Which is more generic.
ESDI, SMD or SCSI.
In my opinion, SCSI is as close are you are going to get to a universal
interface.
As for reading raw data from a drive. The newer the drive, the higher
the bit density and lower the strength of the magnetic fields and hence
the lower the flying height. You have to deal with linear (or
horizontal) recording, perpendicular recording, Heat assisted magnetic
recording, microwave assisted magnetic recording. The latest
technologies are approaching 1TB (yes that's TB) per square inch.
If you spin the platters too slowly you will not be able to distinguish
individual magnetic fluctuations from noise. What do you propose as
your maximum data density (in BPI) and what is the minimum speed you
will need to accurately decode it.
Also once you get into newer drives the sectoring information may be
stored in EEPROM or ROM and not on the disk at all, that would make
decoding the data even more complicated as you don't know where a given
sector starts.
In addition to handling any number of encoding techniques (FM, MFM, GCR,
RLL, MAMR, HAMR, PMR, etc.) news drives also do bad sector mapping so
you would need to be able to handle that as well.
Some kind of programmable data separator (possibly and external DSP)
might be able to handle the high aerial densities.
The GreaseWeazle does this for floppies. That architecture might be a
good starting point to ramp up for hard drives.
Well, that's my 2 cents.
On 4/18/2022 5:09 PM, Douglas Taylor via cctech wrote:
Because of this I'm holding on to my DEC Qbus ESDI controllers!!! You
never know....
Doug
On 4/17/2022 4:35 PM, Guy Sotomayor via cctech wrote:
I chose ESDI and SMD fundamentally because the interface is 100%
digital (e.g. the data/clock separator is in the drive itself). So I
don't need to do any oversampling.
TTFN - Guy
On 4/17/22 11:12, Paul Koning via cctalk wrote:
On Apr 17, 2022, at 1:28 PM, shadoooo via cctalk
<cctalk@classiccmp.org> wrote:
hello,
there's much discussion about the right method to transfer data in
and out.
Of course there are several methods, the right one must be
carefully chosen after some review of all the disk interfaces that
must be supported. The idea of having a copy of the whole disk in
RAM is OK, assuming that a maximum size of around 512MB is
required, as the RAM is also needed for the OS, and for Zynq
maximum is 1GB.
For reading a disk, an attractive approach is to do a high speed
analog capture of the waveforms. That way you don't need a priori
knowledge of the encoding, and it also allows you to use
sophisticated algorithms (DSP, digital filtering, etc.) to recover
marginal media. A number of old tape recovery projects have used
this approach. For disk you have to go faster if you use an
existing drive, but the numbers are perfectly manageable with modern
hardware.
If you use this technique, you do generate a whole lot more data
than the formatted capacity of the drive; 10x to 100x or so. Throw
in another order of magnitude if you step across the surface in
small increments to avoid having to identify the track centerline in
advance -- again, somewhat like the tape recovery machines that use
a 36 track head to read 7 or 9 or 10 track tapes.

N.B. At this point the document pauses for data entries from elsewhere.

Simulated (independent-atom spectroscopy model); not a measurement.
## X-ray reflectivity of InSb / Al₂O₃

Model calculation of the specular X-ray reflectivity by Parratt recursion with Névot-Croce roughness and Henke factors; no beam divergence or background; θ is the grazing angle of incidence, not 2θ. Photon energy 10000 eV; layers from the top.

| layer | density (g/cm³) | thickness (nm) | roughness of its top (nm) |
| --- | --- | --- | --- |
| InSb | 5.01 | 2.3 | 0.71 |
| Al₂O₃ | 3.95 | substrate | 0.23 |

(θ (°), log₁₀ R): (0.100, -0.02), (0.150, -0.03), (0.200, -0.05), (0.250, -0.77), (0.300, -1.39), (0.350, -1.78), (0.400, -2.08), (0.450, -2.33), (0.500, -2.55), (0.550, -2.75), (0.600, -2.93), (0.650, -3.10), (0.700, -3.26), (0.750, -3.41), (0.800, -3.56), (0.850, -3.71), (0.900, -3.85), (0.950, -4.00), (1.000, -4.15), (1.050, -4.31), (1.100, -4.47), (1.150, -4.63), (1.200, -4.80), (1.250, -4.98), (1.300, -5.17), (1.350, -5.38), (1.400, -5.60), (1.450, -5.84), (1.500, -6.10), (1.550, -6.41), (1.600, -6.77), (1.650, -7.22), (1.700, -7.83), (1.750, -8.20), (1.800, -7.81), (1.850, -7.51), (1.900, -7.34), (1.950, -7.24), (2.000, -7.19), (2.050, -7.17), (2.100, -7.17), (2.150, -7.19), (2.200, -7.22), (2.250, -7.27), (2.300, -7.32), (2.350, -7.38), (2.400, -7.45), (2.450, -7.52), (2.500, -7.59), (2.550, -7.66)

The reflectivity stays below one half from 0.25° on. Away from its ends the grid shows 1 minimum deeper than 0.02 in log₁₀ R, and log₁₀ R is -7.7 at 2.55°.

Fred mentioned how life gets hard if you don't have a drive. I'm
wondering how difficult it would be to build a useable "spin table",
basically an accurate spindle that will accept the pack to be
recovered and that will rotate at a modest speed, with a head
positioner that can accurately position a read head along the
surface. One head would suffice, RAMAC fashion. For slow rotation
you'd want an MR head, and perhaps supplied air to float the head
off the surface. Perhaps a scheme like this with slow rotation
could allow for recovery much of the data on a platter that suffered
a head crash, because you could spin it slowly enough that either
the head doesn't touch the scratched areas, or touches it slowly
enough that no further damage results.